The biggest mistake I see people make when greeting a dog is to rush in and touch the dog before the dog has a moment to figure out who they are or what their intentions are. This can be extremely dangerous when dealing with an unknown dog.
When approaching an unknown dog you should ALWAYS check with the person on the end of the leash. Make sure the dog is receptive, and DO NOT TAKE IT PERSONALLY if the handler tells you the dog is not. Just say thank you, and walk away. You never know what the dog’s history is. The dog may have been poorly socialized and fearful of people. The dog may have pain issues. The dog may have been rescued from a life of abuse. You just can’t know.
Not all wagging tails mean receptive dogs. Dogs wag for a multitude of reasons, not all of which are good. Do not take for granted that the dog is wagging because he is friendly.
Avoid staring at a dog that you do not know. This can be very threatening to a dog, and may make an otherwise receptive dog wary of you. If you want to be friendly, talk to the owner for a minute and give the dog a chance to become comfortable with your presence.
It’s never a bad idea to allow the dog to sniff you before you make any attempt to reach for him. This will help him feel secure that he has some information about the stranger who is about to touch him. Would you want a stranger to walk up to you and touch you without greeting you first? I wouldn’t. Sniffing is a greeting for dogs, so let him sniff you first.
Do not reach over a dog when you first meet it. Even if the owner gives their okay. The dog will appreciate your courtesy if you reach under his chin to scratch, and work up to the scratch on top of the head. Having anyone you don’t know who outweighs you tower over you can be intimidating. Be respectful.
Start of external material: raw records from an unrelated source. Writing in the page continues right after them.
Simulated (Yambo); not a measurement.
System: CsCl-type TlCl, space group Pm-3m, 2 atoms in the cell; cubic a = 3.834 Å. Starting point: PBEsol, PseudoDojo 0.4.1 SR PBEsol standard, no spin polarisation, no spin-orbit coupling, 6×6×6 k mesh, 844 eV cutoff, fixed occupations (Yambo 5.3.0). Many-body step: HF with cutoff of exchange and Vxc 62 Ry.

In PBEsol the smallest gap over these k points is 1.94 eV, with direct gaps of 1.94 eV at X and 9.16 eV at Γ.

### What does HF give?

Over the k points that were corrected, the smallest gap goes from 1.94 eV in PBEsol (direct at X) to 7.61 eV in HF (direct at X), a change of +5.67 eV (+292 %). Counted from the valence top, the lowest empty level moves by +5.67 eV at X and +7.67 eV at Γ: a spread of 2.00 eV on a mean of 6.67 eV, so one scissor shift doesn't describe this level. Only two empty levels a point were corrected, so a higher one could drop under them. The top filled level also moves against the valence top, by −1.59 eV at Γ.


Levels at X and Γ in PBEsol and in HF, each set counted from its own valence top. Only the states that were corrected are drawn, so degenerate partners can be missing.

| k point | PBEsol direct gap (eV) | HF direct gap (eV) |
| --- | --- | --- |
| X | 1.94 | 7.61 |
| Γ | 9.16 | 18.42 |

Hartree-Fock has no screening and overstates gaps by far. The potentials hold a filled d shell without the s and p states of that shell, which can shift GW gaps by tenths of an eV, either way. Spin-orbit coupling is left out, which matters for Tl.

I cannot stress enough how much scent means to dogs. As much as we rely on our eyes to maneuver and interpret the world in which we live, dogs use their noses to navigate their world. Imagine being blindfolded and asked to meet a room full of strangers. Don’t deprive the dog his most important sense. Let him sniff you!
Do not anthropomorphise the situation. The dog is a dog, and you are a human, and you have different cultural norms and ways of thinking and behaving. Contrary to popular thought, just because a dog isn’t comfortable with you does not make you a bad person. It also doesn’t make the dog a bad dog. There could be something about your body language, your scent, your haircut, hat, or what you are wearing that the dog doesn’t understand as friendly. It’s nothing personal, and you aren’t going to change it in a five minute interraction. Think of it this way: Human children have been known to be fearful of Santa, clowns, the Easter Bunny at the mall. It doesn’t mean that Santa isn’t a wonderful person. It just means that the child, using his strongest sense (sight), has found someone who looks very different then he is used to, and is scared of the unknown. And we don’t takefear personally, because it cannot be controlled by the fearful.